Running DRP Tabletop Exercises

Link to presentation poster

Like many other service providers, our team has had disaster recovery plans (DRP) for many years. However over time we identified several problems with them as a group, such as poor assumptions, incomplete documentation, and inconsistent testing. Revising our DRPs to use a new, common template in 2022 helped some... but not enough.

We wanted to level-set our assumptions, dependencies, and expectations to increase consistency; improve our understanding of how we'd actually implement our DRPs in the event of a disaster; and identify and remediate any gaps or blind spots, including any incorrect assumptions and missing documentation. We wanted everyone to operate with a common set of assumptions, write and test their DRPs similarly, and identify all service dependencies up and down the stack.

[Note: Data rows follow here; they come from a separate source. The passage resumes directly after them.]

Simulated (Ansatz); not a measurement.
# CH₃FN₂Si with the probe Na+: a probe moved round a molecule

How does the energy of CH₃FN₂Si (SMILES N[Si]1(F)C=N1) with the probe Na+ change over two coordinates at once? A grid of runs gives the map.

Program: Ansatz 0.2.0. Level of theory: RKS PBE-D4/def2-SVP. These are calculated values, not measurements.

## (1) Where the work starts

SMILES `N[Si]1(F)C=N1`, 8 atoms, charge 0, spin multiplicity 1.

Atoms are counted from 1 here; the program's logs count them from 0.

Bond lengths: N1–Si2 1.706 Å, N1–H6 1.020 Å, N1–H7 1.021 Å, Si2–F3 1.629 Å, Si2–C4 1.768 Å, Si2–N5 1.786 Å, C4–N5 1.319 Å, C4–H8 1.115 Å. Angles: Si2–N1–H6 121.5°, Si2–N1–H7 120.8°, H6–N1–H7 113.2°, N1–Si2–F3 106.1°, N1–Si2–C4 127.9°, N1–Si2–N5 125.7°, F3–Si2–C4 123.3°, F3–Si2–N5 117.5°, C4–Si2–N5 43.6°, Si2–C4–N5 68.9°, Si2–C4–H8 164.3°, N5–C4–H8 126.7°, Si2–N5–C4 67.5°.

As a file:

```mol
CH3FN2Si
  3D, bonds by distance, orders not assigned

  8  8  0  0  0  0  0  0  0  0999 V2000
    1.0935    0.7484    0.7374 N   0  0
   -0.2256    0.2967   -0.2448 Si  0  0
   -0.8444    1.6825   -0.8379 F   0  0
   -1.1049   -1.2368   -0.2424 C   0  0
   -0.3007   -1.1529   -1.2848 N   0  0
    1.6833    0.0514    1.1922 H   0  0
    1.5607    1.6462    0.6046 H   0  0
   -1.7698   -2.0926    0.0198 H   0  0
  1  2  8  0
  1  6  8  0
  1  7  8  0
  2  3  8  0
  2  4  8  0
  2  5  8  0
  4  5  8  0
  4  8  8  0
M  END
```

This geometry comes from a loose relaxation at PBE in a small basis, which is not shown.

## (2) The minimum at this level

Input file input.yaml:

We ran tabletop exercises for three of our services' plans over two days: Our VMware service, our primary web hosting service, and our on-campus data center. In each exercise we started with a brief problem description (such as "An attacker has..." or "You were informed that...") and set the team loose to focus on identifying and remediating the problem within the constraints of the DRP.

We measured success both qualitatively and quantitatively, and we improved from the first to the second session. Participants provided useful feedback in the post-event survey. We identified several gaps and made plans to fill them. We also identified ways to make our DRPs better and to run future exercises better.

Category

Current trends/topics/projects

Areas of Focus

  • Knowledge
  • Michigan Technology Community

Objectives

Attendees will have a greater understanding of what a disaster recovery plan (DRP) is and contains, as well as why it's important to write, test, and maintain service-specific DRPs and affiliated documentation. They will have a better idea of how to write and test their own DRPs... as well as what not to do when writing and testing them. Indirectly they may learn about change management and facilitation.

Collaborators

Josh Simon, LSA Technology Services